This year marks the 40th anniversary of Suzy Lamplugh’s disappearance and presumed murder, the charity the Suzy Lamplugh Trust said to mark stalking awareness week, last week. The charity says that the risks posed by stalking including potential escalation to homicide and victim suicide, in all contexts, and particularly those that do not fall under the definition of domestic abuse, require greater recognition and awareness nationally.
Emma Lingley-Clark, Interim Chief Executive Officer of the Suzy Lamplugh Trust, called for ‘urgent, systemic change’ to ensure stalking is prioritised in line with the risk it poses. She said: “Stalking behaviours must be consistently recorded wherever they have contributed to homicide or suicide, so we can fully recognise their role in the escalation to fatal harm.
“Nine years on from raising this during National Stalking Awareness Week 2017, serious failings in the protection of victims persist, as highlighted in our super-complaint on the police response to stalking. We know stalking can escalate into fatal fixation, yet across public bodies and agencies it continues to be dangerously under-estimated — rather than treated with the urgency it demands.
“If the Government is serious about its commitment to halve violence against women and girls it must mandate specialist independent training for criminal justice professionals working on stalking cases and ensure that stalking is included in the ‘Steps to Safety’ training programme for healthcare professionals. Failure to do so will continue to cost lives.”

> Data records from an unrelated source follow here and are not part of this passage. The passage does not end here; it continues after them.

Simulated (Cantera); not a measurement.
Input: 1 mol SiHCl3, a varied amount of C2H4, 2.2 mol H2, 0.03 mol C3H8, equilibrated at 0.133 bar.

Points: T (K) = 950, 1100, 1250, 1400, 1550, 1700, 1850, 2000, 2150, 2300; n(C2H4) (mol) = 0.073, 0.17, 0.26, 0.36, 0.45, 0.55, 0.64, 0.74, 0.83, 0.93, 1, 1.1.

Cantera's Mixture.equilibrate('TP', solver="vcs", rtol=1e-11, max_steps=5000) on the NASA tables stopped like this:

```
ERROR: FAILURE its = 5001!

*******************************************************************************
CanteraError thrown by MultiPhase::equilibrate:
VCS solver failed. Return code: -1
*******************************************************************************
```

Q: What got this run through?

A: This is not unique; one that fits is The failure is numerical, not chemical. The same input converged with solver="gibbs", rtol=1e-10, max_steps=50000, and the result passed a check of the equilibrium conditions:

For more, visit the Trust’s website.
Comment
For the Association of Police and Crime Commissioners (APCC) Joint Leads for Victims, PCCs Clare Moody and Matthew Scott, PCCs for Avon and Somerset and Kent respectively, said: ““PCCs remain committed to working with partners across policing, government and the wider sector to consolidate the response to stalking, ensuring victims’ and survivors’ experiences continue to shape the system.”
Definition
Stalking is defined by the Suzy Lamplugh Trust as a pattern of fixated and obsessive behaviour which is repeated, persistent, intrusive and causes fear of violence or engenders alarm and distress in the victim. The behaviours can be offline (such as visiting the victim’s home or place of work, following the victim or leaving gifts) or online (such as unwanted social media communication, calls, texts, emails, hacking and spyware). Stalking approximately affects one in five women and one in 13 men in their lifetimes. Last year, the Trust says, about 1.4 million adults (aged 16 and over) were victims of stalking in England and Wales. Visit: https://www.suzylamplugh.org/what-is-stalking.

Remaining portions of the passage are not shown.